Dropouts for Belt drive
Sliding vertical dropouts: Sliding dropouts are the best option for belt systems because they are easy to adjust to get the high tension that belts require. You also do not need to tension your belt every time you take your wheel out; it simply drops out and goes slots back in to the perfect tension.
EBB: Eccentric bottom brackets allow your wheel to slot in and out at perfect tension. EBBs require a bit more work than sliding dropouts to get the appropriate belt tension. Making small adjustments to tension is also a bit of a pain.
Horizontal track dropouts: You have to be really careful with belts in horizontal dropouts. If you are using belts and horizontal dropouts, you must have a minimum of 10mm left in the dropout before the belt is tensioned. This space is required to get the belt onto the chainring. Eg. If your chainstay is adjustable between 420-440mm, you must have your belt taut between 430-440mm.
It is essential that a frame modification is done correctly. Not any old frame can be modified to run a belt drive, especially if you want to use it with a Shimano internally geared hub. Shimano IGHs have quite a narrow chainline and this often results in chainrings rubbing on the chainstay. If anyone pulls out a 40lb rubber mallet to flatten your chainstay… have a few words with them!
If you’re going to get this modification made, make sure to see a reputable frame builder. It will often cost around $500 USD to modify a frame including paint. We used Ewen Gellie for our work in Australia. Cycle Monkey in Northern California (USA) also does frame mods.
Chainline, Tyre and Frame Clearance Issues
One of the biggest challenges facing frame manufacturers and the use of belt kits has been frame clearance of the front chainring. This is seen mostly on bikes using belt drive with Shimano internally geared hubs. The gear selector on Shimano hubs is external and on the drive side, resulting in a really narrow chainline.
This is more of a problem for belt-bikes than chain-bikes as:
- Belts and belt cogs are wider than chains and chainrings
- Belt cogs do not get as small as chain cogs
- 46t or bigger is most likely required
- Belt drivetrains are fussy – they must be perfectly aligned
Chainlines of various internally geared hubs:
- Alfine 8 or 11: 44.85mm
- Nexus 8: 44.35mm
- Nexus 7: 43.05mm
- Rohloff with Phil Wood Cog CDC: 52, 54 or 56mm
- Rohloff with Gates Centertrack: 54mm
Working out what belt ratio to use
You will need to use the Gates calculator in order to work out what chainrings and cogs are available for your frame. It all depends on your chainstay length.
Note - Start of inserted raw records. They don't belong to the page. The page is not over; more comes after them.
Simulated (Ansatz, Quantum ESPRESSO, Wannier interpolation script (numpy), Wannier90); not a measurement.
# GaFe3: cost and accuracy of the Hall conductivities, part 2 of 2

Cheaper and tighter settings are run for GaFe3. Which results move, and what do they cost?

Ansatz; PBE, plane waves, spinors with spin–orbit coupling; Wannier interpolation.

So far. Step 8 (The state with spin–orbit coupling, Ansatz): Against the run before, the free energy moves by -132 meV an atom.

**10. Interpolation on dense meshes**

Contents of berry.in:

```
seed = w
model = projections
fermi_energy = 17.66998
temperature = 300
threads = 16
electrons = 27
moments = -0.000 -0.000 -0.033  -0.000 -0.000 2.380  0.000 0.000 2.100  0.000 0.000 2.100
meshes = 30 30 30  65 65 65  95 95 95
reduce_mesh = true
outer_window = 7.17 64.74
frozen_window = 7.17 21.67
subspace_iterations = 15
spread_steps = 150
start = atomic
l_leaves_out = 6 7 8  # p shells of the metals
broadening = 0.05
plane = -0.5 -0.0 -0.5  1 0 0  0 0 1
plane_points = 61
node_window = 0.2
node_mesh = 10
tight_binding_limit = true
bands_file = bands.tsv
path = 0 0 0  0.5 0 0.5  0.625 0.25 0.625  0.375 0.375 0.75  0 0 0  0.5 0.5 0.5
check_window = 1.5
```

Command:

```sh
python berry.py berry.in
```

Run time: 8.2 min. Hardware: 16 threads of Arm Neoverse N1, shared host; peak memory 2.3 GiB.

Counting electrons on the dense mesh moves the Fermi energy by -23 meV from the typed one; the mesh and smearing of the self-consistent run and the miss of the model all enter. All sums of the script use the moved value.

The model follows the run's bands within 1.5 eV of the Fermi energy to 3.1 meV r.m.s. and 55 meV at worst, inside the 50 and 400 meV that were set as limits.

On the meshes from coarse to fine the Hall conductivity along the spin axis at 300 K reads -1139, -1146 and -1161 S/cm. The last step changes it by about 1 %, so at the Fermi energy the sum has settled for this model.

As mentioned above, if you are using the Centertrack kit and horizontal dropouts, you must have a minimum of 10mm left in the dropout before the Belt is tensioned. This space is required to get the belt onto the chainring. Eg. If your chainstay is adjustable between 420-440mm, you must have your belt taut between 430-440mm.
Belt Drive and Tandems
It is possible to use Gates Carbon Drive as a timing belt. This will save you about 250g over a chain and chainrings. In order for Carbon Drive to work on your tandem, the frames boom tube must be 724mm between bottom brackets and you will need to use 130bcd cranks. It is possible to run belts on both the drive and non-drive side of your tandem.
We believe tandem touring with belt drive is best left to sealed roads, as we’ve experienced noise on the timing side on both sandy, and dirt roads with fine dust. If you ride only a small percentage of your travels on dirt, then cleaning the belt with a bit of water every 50-100km won’t bother you too much and certainly doesn’t outweigh the positives of this system on sealed roads.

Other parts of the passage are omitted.